June 1
st
- 5
th
The night bus from Panama to Almirante
came with the usual side-effects: a constant repositioning of my legs
to try and get more comfortable, back ache and a stiff neck. The fact
that I couldn't sleep did mean, however, that I saw a beautiful sun
rise over the coast and jungle. There was a strip of mist across the
horizon, a crisp morning ambiance and shades of yellow and orange
emerged from the night sky. I often want to be able to click my
fingers and have my family and friends with me at such times so they can share in such magical moments - I know that no
words of mine nor any photos can do justice to what my eyes saw.
Having no guide book on Central
America, I arrived in Almirante a little confused, thinking it was a
port town but seeing no water anywhere. Luckily, I had met a couple
of Germans, Ernesto and Julian, and a Swedish girl, Anne, en route
who were more clued up than I on the logistics of getting to Isla
Colon, the island on which my destination, the town Bocas del Toro, stands. We jumped
in a minibus together for the short ride to the shore and then
boarded a water taxi for a 45 minute ride over to the island.

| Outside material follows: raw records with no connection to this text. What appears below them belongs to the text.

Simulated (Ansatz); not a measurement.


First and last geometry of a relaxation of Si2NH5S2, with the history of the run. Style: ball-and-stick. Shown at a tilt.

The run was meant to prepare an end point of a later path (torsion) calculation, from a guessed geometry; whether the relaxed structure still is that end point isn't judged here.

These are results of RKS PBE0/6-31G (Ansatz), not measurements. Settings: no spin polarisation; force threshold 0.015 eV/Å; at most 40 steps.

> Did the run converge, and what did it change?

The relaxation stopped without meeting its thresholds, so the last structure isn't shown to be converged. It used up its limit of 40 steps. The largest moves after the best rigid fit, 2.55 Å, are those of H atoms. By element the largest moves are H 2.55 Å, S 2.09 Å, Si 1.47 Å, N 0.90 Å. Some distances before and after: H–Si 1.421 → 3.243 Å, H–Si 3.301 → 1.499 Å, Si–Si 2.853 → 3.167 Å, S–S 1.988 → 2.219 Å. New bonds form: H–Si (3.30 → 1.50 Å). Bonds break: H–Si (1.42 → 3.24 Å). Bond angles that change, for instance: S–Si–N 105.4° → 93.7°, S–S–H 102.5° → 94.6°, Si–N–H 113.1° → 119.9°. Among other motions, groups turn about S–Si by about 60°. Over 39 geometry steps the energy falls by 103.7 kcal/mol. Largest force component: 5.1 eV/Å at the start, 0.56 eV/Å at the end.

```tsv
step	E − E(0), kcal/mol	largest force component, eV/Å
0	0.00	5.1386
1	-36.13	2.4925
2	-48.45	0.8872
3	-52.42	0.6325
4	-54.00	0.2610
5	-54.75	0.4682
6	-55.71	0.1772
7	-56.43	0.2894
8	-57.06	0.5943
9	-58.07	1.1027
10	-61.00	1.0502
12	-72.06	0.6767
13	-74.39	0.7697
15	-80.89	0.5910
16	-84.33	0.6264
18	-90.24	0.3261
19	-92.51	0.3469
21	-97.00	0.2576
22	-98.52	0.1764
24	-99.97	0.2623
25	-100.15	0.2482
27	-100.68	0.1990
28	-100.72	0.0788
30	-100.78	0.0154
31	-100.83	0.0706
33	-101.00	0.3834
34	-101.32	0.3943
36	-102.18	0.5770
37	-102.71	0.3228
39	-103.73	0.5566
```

We headed straight for the hostel
“Mondu Taitu”, a partner hostel of “Castle Lunar Hostel” in
Panama City but were disappointed on arrival as it didn't live up to
its sister's standards: a small, noisy, wooden shack substitute for
accommodation. We were, however, too hot and tired by that point to
look for a more decent place so entered our names in the guestbook, thankful
at least that we each only had to pay a dollar more for private
double rooms.
Bocas del Toro was not the place to
catch up on the sleep I was lacking (due to travelling straight from
the San Blas islands to Panama City on 2 hours of sleep and then to
Bocas on a night bus). The town is mainly made up of one road along
which numerous bars, restaurants and tour operators stand – ie a
road of temptation. There are Happy Hours in just about every bar so
if you were to plan your drinking schedule well, you could drink at
half price throughout the night. One bar each evening also has a
“Ladies Night” which entitles girls to drink absolutely for free,
usually vodka, rum or gin with a mixer. The constant challenge was
trying to exploit the promotion to get drinks for the guys as well
and I think the bar tender in the Iguana Bar in particular
must have turned a blind eye – surely she didn't really think Anne
and I were the type of girls to be downing rum and cokes every 5
minutes?
On Wednesday night, we got a water taxi
over to the opposite island, Isla Bastimentos, to visit the much
talked about, among the backpacking community at least, Aqua Lounge.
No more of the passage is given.